The Freedom Charter inspires our transformation agenda!
In deciding the relevance of the Freedom Charter in our transformation discourse, some have dwelt much on the specificity of its "text" as opposed to the general thrust of its "spirit". For a document that was drafted 59 years ago, it goes without saying that the relevance of its text will gradually drift into oblivion, because new dynamics demand different ways to specific political, social and economic navigation of prevailing challenges. Over time new obstacles have emerged whilst some have disappeared, and this being so against the backdrop of new navigation technics.
All these changing conditions considered, we must answer the question as to why the ANC continues to consider the Freedom Charter adopted in 1955 at the Kliptown Congress of the People as its basic policy document. And as indicated, the answer lies in the duality often attributed to such important historic documents, that being their "letter" and "spirit".
When we speak of the letter and spirit of the Constitution in one breadth, it is because we are mindful of the fact that the "letter" may have missed some of the important details that we intended to be pronounced by such documents but nonetheless whose inclusion would have made the document too bulky. But where the letter in a Constitution overrides the spirit on a technical basis, there is no doubt that a historic document drafted 59 years ago would lean more on its spirit than the pragmatism of its text.
Thus the question that we should be asking ourselves on the occasion of the 59th Anniversary of the Freedom Charter is as to what were the broad policy objectives of those who gathered in Kliptown in 1955 to adopt this historic document.

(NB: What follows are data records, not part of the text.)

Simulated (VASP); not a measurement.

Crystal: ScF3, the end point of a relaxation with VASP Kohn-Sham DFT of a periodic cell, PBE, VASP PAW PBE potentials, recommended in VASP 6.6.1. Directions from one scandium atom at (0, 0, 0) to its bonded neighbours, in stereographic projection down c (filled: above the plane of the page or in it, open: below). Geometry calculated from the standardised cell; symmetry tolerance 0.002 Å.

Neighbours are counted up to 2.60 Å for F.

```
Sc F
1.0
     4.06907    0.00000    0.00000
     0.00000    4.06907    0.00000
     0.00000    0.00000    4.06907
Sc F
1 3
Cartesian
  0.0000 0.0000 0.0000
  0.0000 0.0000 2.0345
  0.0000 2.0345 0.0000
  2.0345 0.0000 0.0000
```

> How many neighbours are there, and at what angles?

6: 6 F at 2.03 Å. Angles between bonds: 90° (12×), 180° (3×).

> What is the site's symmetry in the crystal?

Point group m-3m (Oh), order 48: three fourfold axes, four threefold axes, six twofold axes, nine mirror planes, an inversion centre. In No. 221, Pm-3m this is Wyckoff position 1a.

The Freedom Charter must be read against the injustices that it sought to annul. By 1955, unlike in 1912 when the ANC was formed, the liberation struggle had made qualitative leaps and so did the oppressive environment. Apartheid which was more intensive and violent particularly during the Defiance Campaign Against Unjust Laws of 1952, had replaced the outright conventional wars of colonial conquest. Markedly, whilst Chief Bambatha and other kings fought to thwart off invasion of Africa by the Europeans, the Congress of the People had in its ranks descendants from both the colonial conquerors and the conquered with legitimate claim to South African citizenship.